BVI Bundesverband Investment und Asset Management eV
Our members are managers of funds such as UCITS or AIF under the UCITS Directive 2009/65/EC and AIFM Directive 2011/61/EU. According to Article 7(1)(a)(iii) of the UCITS Directive and Article 9(5) of the AIFM Directive, the own funds of the management companies shall never be less than the amount required under Article 21 of the Directive 2006/49/EC (now Article 97 of the CRR). Therefore, the proposed RTS is also relevant to our members.
According EBA’s proposal, the so called ‘subtractive approach’ apply under which variable costs items are deduced from the total expense as calculated according to the applicable accounting framework. This proposed calculation differs substantially from the current method in Germany, where a so called ‘additive approach’ is in place. The additive approach consists of adding up a number of pre-defined accounting items. According to the calculation in Germany, investment firms shall demonstrate that they have own funds amounting to at least 25 per cent of their costs shown in the profit and loss account in the last set of annual accounts under general administrative expenses, depreciation and value adjustments of tangible and intangible assets. Costs such as commission expenses are not considered. Some kinds of variable costs which are shown under the cost position ‘general administrative expenses’ as costs such as ‘wages and salaries’ (for example profit sharing, special payments) are also not considered because these costs do not belong to the category of fix costs (cf. BaFin Circular of 21 March 2007, WA 37 – Wp 2015 – 2007/0005). This approach is appropriate and has proven its worth.

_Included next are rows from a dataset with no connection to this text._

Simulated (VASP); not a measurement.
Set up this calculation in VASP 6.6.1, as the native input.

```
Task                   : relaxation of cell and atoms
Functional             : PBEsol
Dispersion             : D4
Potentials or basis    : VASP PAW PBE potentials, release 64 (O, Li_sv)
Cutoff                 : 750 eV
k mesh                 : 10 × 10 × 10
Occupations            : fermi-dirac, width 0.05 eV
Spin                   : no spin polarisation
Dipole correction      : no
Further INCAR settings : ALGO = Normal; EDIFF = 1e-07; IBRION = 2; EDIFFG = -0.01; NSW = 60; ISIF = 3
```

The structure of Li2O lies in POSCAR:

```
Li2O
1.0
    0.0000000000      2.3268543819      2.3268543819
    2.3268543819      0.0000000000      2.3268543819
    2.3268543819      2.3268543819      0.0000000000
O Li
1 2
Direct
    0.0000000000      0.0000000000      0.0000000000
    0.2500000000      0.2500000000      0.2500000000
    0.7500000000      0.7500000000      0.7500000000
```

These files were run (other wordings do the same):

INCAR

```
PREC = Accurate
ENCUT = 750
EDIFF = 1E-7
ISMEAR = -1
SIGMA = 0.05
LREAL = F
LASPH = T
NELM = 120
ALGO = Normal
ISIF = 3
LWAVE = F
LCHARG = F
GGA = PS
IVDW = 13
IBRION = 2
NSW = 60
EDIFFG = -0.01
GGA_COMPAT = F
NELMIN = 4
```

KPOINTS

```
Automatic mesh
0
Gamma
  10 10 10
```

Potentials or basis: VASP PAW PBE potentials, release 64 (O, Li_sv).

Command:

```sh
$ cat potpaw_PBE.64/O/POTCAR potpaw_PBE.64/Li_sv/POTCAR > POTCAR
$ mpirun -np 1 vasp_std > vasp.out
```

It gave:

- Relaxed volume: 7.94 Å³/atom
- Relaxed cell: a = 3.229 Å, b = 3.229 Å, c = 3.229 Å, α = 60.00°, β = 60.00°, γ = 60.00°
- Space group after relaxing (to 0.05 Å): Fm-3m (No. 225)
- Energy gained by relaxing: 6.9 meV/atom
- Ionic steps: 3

However, we recognise that harmonising a standard on own funds requirements is a difficult task considering the existence of many different national accounting standards. Therefore, we support in general terms the aim of the proposed ‘subtractive approach’ provided that certain costs which do not technically belong to the category of fix costs may be deduced from the total expense. We will elaborate further on this proposal below.
Changing the calculation method would lead to ongoing implementation expenses and, in limited cases, to higher own funds requirements based of fixed overheads. This depends on how the wording of ‘total expense’ is defined and which variable costs items should be deduced from the total expense.
Therefore, we propose to clarify the definition of ‘total expense’. According to the Consultation Paper, EBA refers to the ‘total expenses as calculated according to the applicable accounting framework’. The resulting total expense is equal to the ‘expenses’ of the International Financial Reporting Standards (IFRS), which are defined as:
‘… decreases in economic benefits during the accounting period in the form of outflows or depletions of assets or incurrences of liabilities that result in decreases in equity, other then those relating to distributions to equity participants.’
This definition does not include distribution profits. Therefore, we request EBA to clarify that distribution profits are not taken into account under the definition of total expense. Moreover, contract-based profit transfers and taxes on income and similar tax group transfers should also be outside the scope of total expenses.
Furthermore, we disagree with the proposed list of items which may be deducted from the total expenses.
The list of items which may be deducted from the total expenses should also consider voluntary social security and fringe benefits, even in the event that the investment firm determines the amount of these items at its reasonable discretion (for example employees shares) or that the items are variable in relation of the amount (for example variable performance bonus, employees’ anniversaries).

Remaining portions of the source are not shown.